How Environmental Policies Handed Iran Strategic Control Over the Strait of Hormuz
Iran did not create the strategic leverage it currently holds over the Strait of Hormuz, one of the world's most critical maritime chokepoints. That accomplishment belongs to environmental activists and policymakers who, over decades, have spent tens of billions of dollars opposing fossil fuel development across Western nations in the name of preventing climate catastrophe.
The Avoidable Energy Dependency
Fossil fuels aren't found exclusively in the Middle East or a handful of other regions. They exist in abundance across Western Europe and most other parts of the world. According to a comprehensive 2013 Energy Information Administration study that focused on emerging shale technologies in 42 countries, "globally, 32 percent of the total estimated natural gas resources are in shale formations alone while 10 percent of estimated oil resources are in shale or tight formations." The fundamental problem is that European nations and others deliberately chose not to develop these substantial energy resources.

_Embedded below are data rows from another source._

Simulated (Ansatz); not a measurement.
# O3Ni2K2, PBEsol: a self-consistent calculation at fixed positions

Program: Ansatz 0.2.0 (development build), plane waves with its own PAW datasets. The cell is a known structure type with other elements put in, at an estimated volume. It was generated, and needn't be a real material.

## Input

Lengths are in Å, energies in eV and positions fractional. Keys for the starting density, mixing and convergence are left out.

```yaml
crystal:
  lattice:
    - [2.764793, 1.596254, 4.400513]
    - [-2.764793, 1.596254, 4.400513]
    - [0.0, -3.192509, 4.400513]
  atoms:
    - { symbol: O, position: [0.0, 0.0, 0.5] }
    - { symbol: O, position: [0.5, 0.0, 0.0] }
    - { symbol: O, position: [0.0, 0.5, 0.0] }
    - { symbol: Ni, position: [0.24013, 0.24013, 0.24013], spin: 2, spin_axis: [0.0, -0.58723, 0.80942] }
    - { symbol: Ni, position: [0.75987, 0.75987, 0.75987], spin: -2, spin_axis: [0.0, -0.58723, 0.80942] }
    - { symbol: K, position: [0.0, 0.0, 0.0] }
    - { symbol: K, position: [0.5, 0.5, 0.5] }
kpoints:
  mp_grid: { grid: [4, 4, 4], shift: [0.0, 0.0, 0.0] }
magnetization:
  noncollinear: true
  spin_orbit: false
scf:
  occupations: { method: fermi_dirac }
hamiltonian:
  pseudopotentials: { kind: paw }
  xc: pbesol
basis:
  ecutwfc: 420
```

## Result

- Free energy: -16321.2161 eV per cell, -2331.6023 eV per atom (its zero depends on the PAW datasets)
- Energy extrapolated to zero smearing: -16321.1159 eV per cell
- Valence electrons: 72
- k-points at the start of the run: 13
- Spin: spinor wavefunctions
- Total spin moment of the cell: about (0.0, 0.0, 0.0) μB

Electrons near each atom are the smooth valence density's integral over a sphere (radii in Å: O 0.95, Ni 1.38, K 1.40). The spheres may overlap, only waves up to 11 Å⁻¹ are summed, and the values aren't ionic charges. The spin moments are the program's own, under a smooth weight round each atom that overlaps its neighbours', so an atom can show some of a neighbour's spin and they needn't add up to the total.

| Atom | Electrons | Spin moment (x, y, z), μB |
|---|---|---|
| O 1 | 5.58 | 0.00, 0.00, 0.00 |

The United States shale revolution demonstrates that Europe's current dependency on oil and gas imports, and thus on the Strait of Hormuz, was completely avoidable. Until the shale revolution took hold in the 2010s, America was the world's largest importer of oil and natural gas. But once regulatory and environmental barriers eased and hydraulic fracturing scaled commercially, the U.S. transformed into the world's top producer of both oil and natural gas and the leading exporter of liquefied natural gas.
The dramatic shift resulted in:
- Net imports of petroleum products plunging to historic lows
- Domestic energy prices falling significantly
- Washington gaining substantial diplomatic leverage instead of ceding it
That same kind of energy abundance was readily available to Western Europe. But Europe systematically rejected it through policy decisions.
European Nations That Chose Energy Dependence
The United Kingdom placed onshore fracking for shale gas under a moratorium in 2019, ignoring a major 2013 EIA assessment showing that the Bowland Shale Formation alone holds roughly 26 trillion cubic feet of technically recoverable shale gas and 0.7 billion barrels of shale oil. Last year, the UK followed up the moratorium with an outright ban. For additional emphasis, the newly-elected Labour government also banned new licensing for oil and gas fields in the North Sea, pursuing net-zero targets despite the UK's long history as a major producer. Aggressive development would have made Britain a major producer and possibly restored its past status as a significant energy exporter.
France took an even more extreme position in 2011 when it became the first country to ban fracking nationwide. In 2017, France also banned all new oil and gas exploration and required an end to fossil fuel production by 2040. Yet France sits atop the largest assessed shale resources in Western Europe — 137 trillion cubic feet of technically recoverable shale gas, enough for decades of consumption, and 4.7 billion barrels of shale oil. Aggressive development could have transformed France from a major net energy importer into a major net exporter.
Germany's experience mirrors France's. Its 2016 ban on fracking, part of the broader "Energiewende" policy that also phased out coal and nuclear power, left its 17 trillion cubic feet of shale gas and 0.7 billion barrels of shale oil completely undeveloped. This self-inflicted dependence on imported oil and gas left Germany brutally exposed after Russia's energy became unavailable following that country's invasion of Ukraine.
The Netherlands, also once a conventional gas exporter via the Groningen field, imposed a shale-gas moratorium in 2013 that has become effectively permanent. Its West Netherlands Basin holds an estimated 26 trillion cubic feet of shale gas and 2.9 billion barrels of shale oil — substantial resources left in the ground as the country shifted to net-importer status for gas.
The Strategic Consequences
These collective policy decisions across Western Europe have created a dangerous energy dependency that gives Iran significant strategic leverage over global energy markets through its control of the Strait of Hormuz. The chokepoint handles approximately one-fifth of the world's petroleum consumption and about one-third of all seaborne traded oil. By choosing not to develop their own abundant fossil fuel resources, European nations have effectively transferred geopolitical power to Middle Eastern producers, particularly Iran, which can threaten to disrupt this critical shipping lane.
The environmental lobby's decades-long campaign against fossil fuel development, while aimed at addressing climate concerns, has inadvertently strengthened Iran's position as a regional power with disproportionate influence over global energy security. This outcome highlights the complex trade-offs between environmental goals and geopolitical realities in energy policy decisions.